Meanwhile, at George Washington University, all is calm.

Decision makers at the private Washington, D.C. university of 10,400 undergraduates have worked hand in hand with faculty members from various departments in the school’s first MOOC initiative, doing their best to avoid disharmony with the people who will eventually teach the classes composed of tens of thousands of people from around the world.

GW faculty, in many ways, have been given some level of control over the university’s approach to its first set of MOOCs. That’s hardly an accident, said Paul Schiff Berman, GW’s vice provost for online education and academic innovation.

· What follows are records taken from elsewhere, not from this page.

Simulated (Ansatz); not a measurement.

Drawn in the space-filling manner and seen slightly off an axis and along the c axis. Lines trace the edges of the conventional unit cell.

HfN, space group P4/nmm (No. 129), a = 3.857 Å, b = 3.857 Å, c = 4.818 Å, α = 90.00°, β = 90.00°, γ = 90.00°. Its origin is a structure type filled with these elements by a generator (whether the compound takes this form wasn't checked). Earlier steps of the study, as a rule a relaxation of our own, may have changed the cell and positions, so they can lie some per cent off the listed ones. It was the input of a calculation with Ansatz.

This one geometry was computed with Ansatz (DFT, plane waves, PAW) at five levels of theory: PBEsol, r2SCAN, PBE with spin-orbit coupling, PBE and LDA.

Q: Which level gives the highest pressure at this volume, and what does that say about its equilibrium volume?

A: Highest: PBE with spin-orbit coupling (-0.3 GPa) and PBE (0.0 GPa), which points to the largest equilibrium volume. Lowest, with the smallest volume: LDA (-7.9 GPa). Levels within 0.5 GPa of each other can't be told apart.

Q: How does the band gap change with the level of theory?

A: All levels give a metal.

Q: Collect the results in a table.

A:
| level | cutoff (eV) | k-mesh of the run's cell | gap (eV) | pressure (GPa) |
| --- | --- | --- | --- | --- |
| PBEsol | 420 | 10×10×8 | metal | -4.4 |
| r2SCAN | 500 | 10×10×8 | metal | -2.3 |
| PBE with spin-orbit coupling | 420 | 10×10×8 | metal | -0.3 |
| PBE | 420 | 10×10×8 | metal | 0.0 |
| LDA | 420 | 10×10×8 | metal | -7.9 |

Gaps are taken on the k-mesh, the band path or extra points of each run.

“We see MOOCs as a way of empowering faculty who are interested in reaching a very different audience than they’re used to,” said Berman, who said massive courses would be just another addition to the school’s 76 credit-bearing online education programs. “Our approach to MOOCs have not engendered any kind of faculty backlash, which I’m happy to say.”

(Next page: Why skepticism is okay)

The university hasn’t dived head first into the controversial courses hosted by platforms like edX and Cousera; rather, GW officials have met with members of the faculty senate, ensuring educators that no one would be required to participate in GW’s MOOCs.

“If there are faculty members who are interested, it seems to me that it’s incumbent upon a university to figure out pathways for faculty to do that,” Berman said.

And that might me the key difference in how GW has approached its foray into the MOOC market: Berman said he’s made sure to maintain close contact with professors interested in the experimental online platform, encouraging them to discuss MOOCs with their peers on campus.

“It’s always better when it comes from colleagues than administrators,” he said. “I have no interest in forcing faculty members who are not interested in online education to teach an online course.”

GW’s approach stands in stark contrast to some MOOC initiatives that have launched over the past year, including a plan to enroll more than 100,000 State University of New York (SUNY) students in MOOCs without increasing faculty.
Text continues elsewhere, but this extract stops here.